Whether the President’s reelection makes you rejoice or tear out your hair, one thing is certain. With the election behind us, the biggest changes to export controls in a generation are about to become a reality.

The Administration launched export control reform in 2009 with great fanfare. By 2012, many thought it had run out of gas. Going into an election year, visible progress was hard to see from the outside, but unpublished regulations continued to stack up. Since the election, OMB has published three of the more than 20 regulations sitting in the hopper. The rest will follow as soon as there is space available in the Federal Register.

The reform plan drafted by the National Security Council, of which I was an author, has a three phase approach. Phase 1 changed policies, which could be done with a minimum of formal process. Phase 2 was to streamline and harmonize the different agencies’ regulations, including a complete rewrite of the control lists. It was huge task which required thousands of man hours, but will be largely complete when the current backlog becomes final rules. Phase 3 involves statutory changes, merging agencies and the control lists, and is still to come.

“With the election behind us, the biggest changes to export controls in a generation are about to become a reality.”

Phase 1 has already had significant impact – albeit mostly behind the scenes. Consider enforcement. A large group of law enforcement agencies (FBI, ICE, OEE, DoD IG, etc.) investigate export control violations, and it was common for multiple agencies to investigate the same matter without talking to each other. Sometimes this blew cases by exposing another agency’s investigation, and there is no telling how many cases were never solved because information wasn’t shared. So Immigration and Customs Enforcement established the Export Enforcement Coordination Center (E2C2), where the agencies pool resources. Since E2C2 opened, in 60 percent of the enforcement cases some other agency had relevant information that had been independently developed. This new level of coordination is hugely important in allowing the government to effectively prosecute export violations. This and numerous other parts of Phase 1 are now essentially complete.

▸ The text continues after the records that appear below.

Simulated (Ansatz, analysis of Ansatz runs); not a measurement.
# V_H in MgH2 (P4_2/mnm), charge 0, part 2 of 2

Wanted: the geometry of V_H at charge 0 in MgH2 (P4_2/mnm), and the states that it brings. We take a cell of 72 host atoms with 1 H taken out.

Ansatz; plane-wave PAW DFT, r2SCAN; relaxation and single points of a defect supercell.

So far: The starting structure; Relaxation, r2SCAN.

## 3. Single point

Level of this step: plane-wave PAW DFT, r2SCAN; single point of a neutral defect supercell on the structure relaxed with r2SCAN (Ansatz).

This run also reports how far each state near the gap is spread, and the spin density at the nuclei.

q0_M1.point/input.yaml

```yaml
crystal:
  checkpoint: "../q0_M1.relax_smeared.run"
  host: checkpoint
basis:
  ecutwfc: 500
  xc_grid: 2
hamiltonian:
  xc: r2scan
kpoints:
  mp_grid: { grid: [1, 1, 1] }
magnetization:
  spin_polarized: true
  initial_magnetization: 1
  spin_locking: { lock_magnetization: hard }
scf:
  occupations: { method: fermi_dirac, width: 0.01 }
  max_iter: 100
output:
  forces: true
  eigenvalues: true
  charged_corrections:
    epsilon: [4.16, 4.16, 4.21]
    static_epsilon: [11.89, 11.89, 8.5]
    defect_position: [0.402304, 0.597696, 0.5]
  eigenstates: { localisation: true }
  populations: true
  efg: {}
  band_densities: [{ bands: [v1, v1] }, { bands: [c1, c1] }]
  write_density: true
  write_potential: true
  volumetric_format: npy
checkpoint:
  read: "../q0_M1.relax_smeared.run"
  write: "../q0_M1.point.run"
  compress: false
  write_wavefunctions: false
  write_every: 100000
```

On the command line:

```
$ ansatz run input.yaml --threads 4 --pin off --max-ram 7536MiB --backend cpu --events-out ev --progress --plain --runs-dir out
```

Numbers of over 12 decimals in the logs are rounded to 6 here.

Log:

The regulatory push since the election marks the beginning of the end of Phase 2. Leaving the statutory authorities of the agencies intact, the goal is the most comprehensive rewrite of export control regulations in a generation. In the first half of 2013, if all goes according to plan, entirely reworked control lists and new procedures are going live. Even if the Administration runs into unforeseen opposition that prevents it from completing Phase 3, Phase 2 is now pretty much a given. Industry needs to prepare for a rapidly changing regulatory environment starting now.

“In the first half of 2013, if all goes according to plan, entirely reworked control lists and new procedures are going live.”

Companies that are positioned to take advantage of the new system will have a strategic advantage. Those that don’t plan may find their operations disrupted. If your company’s business involves products or services that are regulated for export:

  1. Secure current operations. Carefully assess proposed rules that will define the controls impacting your company, including the impact on outstanding export authorizations, and jurisdiction and classification determinations. As jurisdiction for large numbers of items transfers from one agency to another, careful planning will prevent significantly disruptive surprises.
  2. Prepare for new opportunities. Coming changes will streamline access to many existing markets, and open entirely new ones. The biggest advantage will go to the first movers.
  3. Come clean. Enhanced enforcement means lingering problems are more likely to bite. Voluntary disclosure of past violations will put them behind you with the greatest likelihood of reducing or eliminating penalties.

The new system won’t be nirvana, but it will be a lot better than what we have now. Get ready!